This allows servers, PCs, and networking devices to be deployed globally without redesigning power interfaces.
Common IEC connector types
C13 / C14
The most widely used configuration for PCs, monitors, and standard servers. C13 connects to equipment, while C14 is typically found on PDUs and power inlets.
It supports moderate current loads and is the default choice for most IT racks.
C19 / C20
Designed for higher power consumption equipment such as enterprise servers, storage arrays, and UPS systems. These connectors support higher current capacity and are common in modern high-density data centers.
C5 / C7 / C15
Used in low to medium power devices like laptops, AV equipment, and some networking hardware. C15 variants are better suited for higher temperature environments compared to standard C13 setups.
How to Identify the Right IEC Cable
Selection depends on electrical load, thermal conditions, and equipment category rather than connector shape alone.
Key selection factors
- Current rating: C13 is generally used for lower load equipment, while C19 supports higher wattage systems
- Heat tolerance: High-performance servers often require higher temperature-rated connectors
- Equipment type: Servers, switches, and PDUs determine connector pairing (C14/C20 inlets vs C13/C19 outlets)
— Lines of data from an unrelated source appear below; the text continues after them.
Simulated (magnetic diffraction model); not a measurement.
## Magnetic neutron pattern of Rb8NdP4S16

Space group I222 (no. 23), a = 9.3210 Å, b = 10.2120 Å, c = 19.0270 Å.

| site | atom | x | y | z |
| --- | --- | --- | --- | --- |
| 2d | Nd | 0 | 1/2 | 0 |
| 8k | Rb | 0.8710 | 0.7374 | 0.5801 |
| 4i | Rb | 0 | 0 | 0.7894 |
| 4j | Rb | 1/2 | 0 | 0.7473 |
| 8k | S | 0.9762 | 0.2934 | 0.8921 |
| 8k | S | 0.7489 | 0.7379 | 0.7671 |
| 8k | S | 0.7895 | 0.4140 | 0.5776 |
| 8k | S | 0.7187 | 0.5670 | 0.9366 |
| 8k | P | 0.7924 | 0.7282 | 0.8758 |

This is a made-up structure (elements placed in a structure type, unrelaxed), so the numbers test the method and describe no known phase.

- Cable gauge: Thicker conductors reduce resistance and heat buildup, especially in high-density racks
In practice, matching the correct inlet-outlet pair is essential to avoid overload conditions and ensure stable power delivery.
IEC Cable Role in Data Center Architecture
Data centers rely heavily on redundant power distribution systems, typically using A/B power feeds. IEC cables enable standardized rack-level connectivity between servers and PDUs.
Typical data center power architecture is usually built around redundancy, where PSU A connects to PDU A and UPS A, while PSU B connects to PDU B and UPS B.
C13/C14 is commonly used for general compute nodes, while C19/C20 is preferred for high-power workloads such as GPU servers and AI clusters.
As rack density increases, higher-capacity connectors are becoming more common to support greater power demands per device.
Ethernet Cable Categories and Performance
Ethernet cables are categorized by performance standards, with each generation supporting higher bandwidth, speed, and noise resistance.
Category overview
- Cat5e: Up to 1 Gbps, suitable for basic networks
- Cat6: Up to 10 Gbps (short distances), common in SMB environments
- Cat6A: Up to 10 Gbps at 100 meters, widely used in enterprise and modern data centers
- Cat7: Highly shielded ISO-class cable, less commonly used in standard RJ45 deployments
- Cat8: Up to 25–40 Gbps for short rack-level connections
Among these, Cat6A has become the default standard for enterprise deployments due to its balance of performance, distance support, and cost efficiency.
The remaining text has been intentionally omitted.